[Openswan Users] Debian packages needed.

Ferdinand O. Tempel pw at linuxops.net
Thu Oct 7 23:46:38 CEST 2004


On Thu, 2004-10-07 at 21:24, Joost Kraaijeveld wrote:
> Hi Paul,
> 
> users-bounces at openswan.org schreef:
> > Can someone provide me with an ipsec barf output in this 'non
> > working' state without opportunistic encryptiom?
> 
> I do not question your helpfulness in any way (is this English???; anyway, I declare hereby that you have been always helpfull to me), and I know what my problem is: I do not have an ipsec.secrets to start with ( see attached barf file ;-)). 
> 
> But my complaint is that I cannot find any info on how to make that file without disrupting my current Debian installation in any way (can it be done, how do I (re)use files etc.?). Should I create a ipsec.secrets into the /etc/ipsec.d directory structure or not? If so, why and how should I do that? If not, what does this directory structure mean in relation to the ipsec.conf file? 

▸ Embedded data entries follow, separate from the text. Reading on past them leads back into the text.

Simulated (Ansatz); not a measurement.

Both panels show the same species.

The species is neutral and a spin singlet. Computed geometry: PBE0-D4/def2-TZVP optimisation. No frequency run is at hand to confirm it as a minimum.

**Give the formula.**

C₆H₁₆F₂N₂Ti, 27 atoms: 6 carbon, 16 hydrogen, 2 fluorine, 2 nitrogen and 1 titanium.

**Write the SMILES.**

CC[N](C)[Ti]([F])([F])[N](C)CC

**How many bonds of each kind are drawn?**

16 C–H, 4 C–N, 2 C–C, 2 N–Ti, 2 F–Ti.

The debian package has a postinst script which does all sort of funky
stuff with generating keys pairs and certificates and whatnot (IOW, it
creates /etc/ipsec.secrets for you). debconf should have asked you if
you wanted to do that upon package installation. Are you saying that
part doesn't work for you?: reportbug openswan. Or are you saying you
didn't get the question at all? Configure debconf to lower the priority
of questions asked (man debconf.conf), or dpkg-reconfigure openswan
which will show you all low priority questions, no matter what.

By your own admission, you're a user. Following your line of reasoning
below, would you need to care how things interact with eachother
exactly?

> I am just a user, not a developer, of ipsec and OpenSwan. Ask me anything about C++ and I will be glad to answer it... I cannot know every thing of every thing I use in detail. 

Well, with ipsec in general and openswan in particular, IMO you should
pretty much have a clue about what you're doing. You can't expect a
generic package installation to be able to be a 1:1 match with your
particular situation. It can set up a few sane defaults for you, but
that's about all you can expect, IMO. You will have to read the manual
to get a good grasp on how to configure openswan (even the quickstart
manual on openswan.org will do for that, not to mention the stuff in
/usr/share/doc/openswan). How can a VPN ever be secure without verifying
how things are set up? Or better, doing it yourself? If you don't want
to bother, get an administrator to do it for you.

You're barking up the wrong tree, IMO, no offence.

-- 
Regards,

Ferdinand O. Tempel

Your friendly neighborhood linuxops.net administrator.
-- 
Regards,

Ferdinand O. Tempel

Your friendly neighborhood linuxops.net administrator.